Saturday, September 26, 2009

Ichabod Spencer's Blight

The best of men are men at best. One example of this sad truth is Pastor Ichabod Spencer, whose stories I featured in a blog post last week.

Ichabod Spencer was a wonderful and caring shepherd who sought lost people with a carefulness seldom seen today. And yet, he had a blight. Not a blind spot. Not a blemish. This was a blight.

For when the Fugitive Slave Law of 1850 was passed, Ichabod Spencer preached, and later published as a booklet, a sermon denouncing those who resisted this law. Building his case solely on Romans 13:1-7 and Titus 3:1, he adamantly insisted that obedience to the rule of the law of the land, including the Fugitive Slave Law, was every Christian's duty.



The Fugitive Slave Law severely penalized anyone caught helping an escaped slave. It was part of the Compromise of 1850 that Congress passed in a Neville Chamberlain-style attempt to preserve peace at the expense of righteousness. The Fugitive Slave Law actually backfired and greatly contributed to the outbreak of Civil War, because it forced every Northerner to decide between helping escaped slaves and breaking the law, or obeying the law and allowing escaped slaves to be captured and returned to the South.

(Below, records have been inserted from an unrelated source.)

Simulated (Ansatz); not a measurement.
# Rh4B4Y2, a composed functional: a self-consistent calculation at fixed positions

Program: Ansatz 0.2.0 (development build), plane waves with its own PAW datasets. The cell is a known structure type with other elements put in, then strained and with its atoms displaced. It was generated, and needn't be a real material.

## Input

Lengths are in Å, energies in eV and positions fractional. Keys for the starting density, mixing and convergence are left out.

And Pastor Spencer came down on the wrong side of this, the most serious social issue of his day. His sermon never once mentions Deuteronomy 23:15, which clearly commands, "You shall not hand over to his master a slave who has escaped from his master to you". This is unconscionable. He was not alone. Sounding Forth the Trumpet cites a statistic from a secular abolitionist of the day who said that less than 1% of the North's 30,000 clergymen stood up against the Fugitive Slave Law. Even Abraham Lincoln, when running for president, agreed with Stephen Douglas that the Fugitive Slave Law should be enforced.

Rather than causing us to become angry, this ought to frighten us into humility and self-examination. These men were sincerely standing up for the truth as they saw it. Pastor Spencer did a great deal of good in his life. He was a better pastor than many pastors today. And yet, he failed on this major issue. Instead of examining his culture through the grid of Scripture, he used the Bible to justify his cultural presuppositions about slavery.

The frightening thing is that it is probable that each of us has imbibed some serious error from our own culture today. Future generations will look back upon us, as we look back upon the Spencers of the 1850s, and wonder, "How could they ever have justified this?" This in turn will cause them to doubt the veracity of even the things that we were right about.

What are some specific issues in your culture today where you think Christians have "missed the mark"?